THE PPP/C administration has embarked on an aggressive developmental agenda. Among the several elements of that development matrix are job creation, infrastructural development and an enhanced delivery of social goods including education, health, housing and water.
During a recent press conference, Vice-President Dr. Bharrat Jagdeo indicated that part of this development drive was being fuelled by efforts to enhance economic diplomacy with international partners.
According to the Vice-President, this agenda is facilitated by a robust diplomatic initiative, both at the bilateral and multilateral levels. Emphasis is now being placed on economic diplomacy which has opened new doors to financial institutions. Only recently, Guyana secured a loan to the amount of US$150 which will be substantially utilized to advance the housing drive.

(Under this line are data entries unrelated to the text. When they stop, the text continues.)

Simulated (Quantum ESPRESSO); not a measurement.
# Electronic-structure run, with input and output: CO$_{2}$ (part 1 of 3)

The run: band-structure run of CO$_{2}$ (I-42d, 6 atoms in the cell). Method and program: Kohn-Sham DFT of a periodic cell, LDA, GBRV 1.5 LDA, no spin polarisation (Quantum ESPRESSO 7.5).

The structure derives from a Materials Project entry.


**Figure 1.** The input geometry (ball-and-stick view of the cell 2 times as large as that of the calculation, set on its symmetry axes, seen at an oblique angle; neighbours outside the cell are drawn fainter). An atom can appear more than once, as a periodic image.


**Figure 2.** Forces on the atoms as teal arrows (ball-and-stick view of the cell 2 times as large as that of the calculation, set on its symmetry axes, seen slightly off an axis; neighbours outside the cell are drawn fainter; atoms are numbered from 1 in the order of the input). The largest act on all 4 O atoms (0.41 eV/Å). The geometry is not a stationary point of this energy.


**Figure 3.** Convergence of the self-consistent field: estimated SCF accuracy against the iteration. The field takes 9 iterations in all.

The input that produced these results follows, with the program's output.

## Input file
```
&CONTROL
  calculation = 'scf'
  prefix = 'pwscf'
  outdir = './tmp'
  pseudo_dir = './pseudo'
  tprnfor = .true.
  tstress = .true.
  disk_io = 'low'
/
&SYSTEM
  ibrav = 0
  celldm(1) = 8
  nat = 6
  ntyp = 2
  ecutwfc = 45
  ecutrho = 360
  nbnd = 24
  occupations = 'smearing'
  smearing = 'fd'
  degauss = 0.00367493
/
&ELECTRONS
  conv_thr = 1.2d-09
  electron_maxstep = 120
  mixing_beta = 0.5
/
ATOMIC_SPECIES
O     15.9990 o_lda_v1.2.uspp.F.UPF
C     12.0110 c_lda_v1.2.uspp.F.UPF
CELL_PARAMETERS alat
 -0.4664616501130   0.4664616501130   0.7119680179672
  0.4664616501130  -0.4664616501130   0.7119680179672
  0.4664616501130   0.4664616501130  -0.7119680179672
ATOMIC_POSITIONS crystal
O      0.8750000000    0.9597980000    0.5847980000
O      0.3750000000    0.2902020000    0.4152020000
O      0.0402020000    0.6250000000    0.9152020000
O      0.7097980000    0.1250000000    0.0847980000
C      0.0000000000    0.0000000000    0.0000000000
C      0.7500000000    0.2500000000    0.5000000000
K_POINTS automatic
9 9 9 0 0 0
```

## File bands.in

According to Dr. Jagdeo, this loan would allow for an acceleration of the housing programme. The PPP/C has already created 30,000 of the 50,000 house lots promised in its 2020 Elections Manifesto. And this is despite the fact that several prime lands that could have been used for housing- development purposes were given away by the previous APNU+AFC to cronies and friends.
The PPP/C has been doing an extraordinary job in terms of resource mobilization which is so critical to advance the massive infrastructural development currently underway. This resulted, as noted by Dr. Jagdeo, from a shift from political to economic diplomacy where the economic interests of the country take precedence over political or ideological considerations.
This is indeed how it should be. The fact is that we live in a new and changing global dispensation in which economic interests are paramount. The end of the Cold War in the late 1980s has brought in its wake an end to a system of ‘spheres of influence’ in which access to development financing was largely based on where a country stood on the ideological divide.
Guyana during the past years paid a heavy price for its ideological meanderings, especially during the Burnham regime, reaching a point where the country was literally blacklisted by the international financial institutions including the International Monetary Fund (IMF), which at one time regarded the country under the then PNC regime as ‘uncreditworthy.’
Thankfully, all of that has changed following the restoration of democratic rule on October 5, 1992. Under the PPP/C, the country not only restored financial credibility but also benefitted from substantial developmental financing by way of debt relief, grants and concessional funding.
Former President and Vice-President Dr. Jagdeo must be commended for the role he played in debt write-offs, both under the Highly Indebted Poor Country Initiative (HIPIC) and the Enhanced HIPIC terms and the subsequent mobilization of financial resources under the Low Carbon Development Strategy. The most recent carbon credits payment to the country is attributable to the hard and painstaking work done by the former President.
President Dr. Mohamed Irfaan Ali’s high-profile and proactive role in attracting foreign investments to the country has also been paying handsome dividends. Guyana is now seen as a country full of investment opportunities. Private sector collaboration between Guyana and several countries, both from the east and the west, has increased significantly over the past few years.
This is due in large measure to the emerging oil and gas sector, but also to an aggressive foreign policy based on economic diplomacy, aimed at the continuing enhancement of the standard of living of the Guyanese people.
In the final analysis, the efficacy of foreign policy is determined by the extent to which it promotes the domestic agenda. Guyana under the previous PNC regime had an over-sized and bloated foreign service, but with little to show for it in terms of foreign investments in the country. Thankfully, all of that has changed and there is now a positive correlation between foreign-policy initiatives and advancement of the economic and social well-being of the Guyanese people.